According to the survey, people are also keeping treasured memories in the cloud with 68 per cent storing an average of 920 photos online. They’re also storing an average of 226 music tracks and 45 video files in the cloud.
However, few are planning ahead with regards to what happens to these prized assets when they die. Only 32 per cent of respondents have made any kind of formal provision such as plans to share passwords with loved ones or leaving details in a will. This means that billions of pounds of digital assets could be potentially lost forever.
The study, ‘Generation Cloud 2012’, commissioned by Rackspace and backed by quantitative third party research of 2,000 UK adults also reveals:
- On average, people spend three hours every single day using cloud services – an increase of 45 minutes per day from 2011
- We’re trusting the cloud with important data – over half (55 per cent) of the respondents store passwords in the cloud with 39% keeping important financial or legal documents in the cloud such as credit card numbers, bank statements, and copies of their will.
- Security (cited by 57 per cent) and privacy (by 54 per cent) are the biggest concerns related to cloud services. Just 12 per cent said they ‘totally trust’ their cloud provider.

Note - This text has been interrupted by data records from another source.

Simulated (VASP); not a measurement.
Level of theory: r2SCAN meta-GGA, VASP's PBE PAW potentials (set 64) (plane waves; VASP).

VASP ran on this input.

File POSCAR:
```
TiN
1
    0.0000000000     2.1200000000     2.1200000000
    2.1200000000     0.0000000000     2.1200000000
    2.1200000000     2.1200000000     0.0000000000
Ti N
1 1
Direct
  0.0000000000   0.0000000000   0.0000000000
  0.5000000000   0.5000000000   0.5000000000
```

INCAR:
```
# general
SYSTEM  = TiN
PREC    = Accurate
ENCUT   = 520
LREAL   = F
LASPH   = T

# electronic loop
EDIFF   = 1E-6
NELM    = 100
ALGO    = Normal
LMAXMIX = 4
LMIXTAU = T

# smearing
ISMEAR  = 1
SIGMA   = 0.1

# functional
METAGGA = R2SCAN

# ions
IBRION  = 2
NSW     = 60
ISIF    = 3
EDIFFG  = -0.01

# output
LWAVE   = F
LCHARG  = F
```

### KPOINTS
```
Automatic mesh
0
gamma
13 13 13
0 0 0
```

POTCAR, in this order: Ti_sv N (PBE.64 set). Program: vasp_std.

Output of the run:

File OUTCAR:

Sarah Needham, Senior Associate at International law firm Taylor Wessing concludes: “There is no doubt that cloud computing is the key trend for the tech sector and for us as consumers over the short and long term. Consumers must re think their approach to the data they put in the cloud and how they can ensure that the content is protected as they wish after they die. The key message is still to check site terms and conditions match what you expect will be done with your data and consider including passwords in your will for your executors to manage your data after you have gone. Don't rely on the legislation tortoise to protect your data as the state will never be able to catch up with the innovation hare.”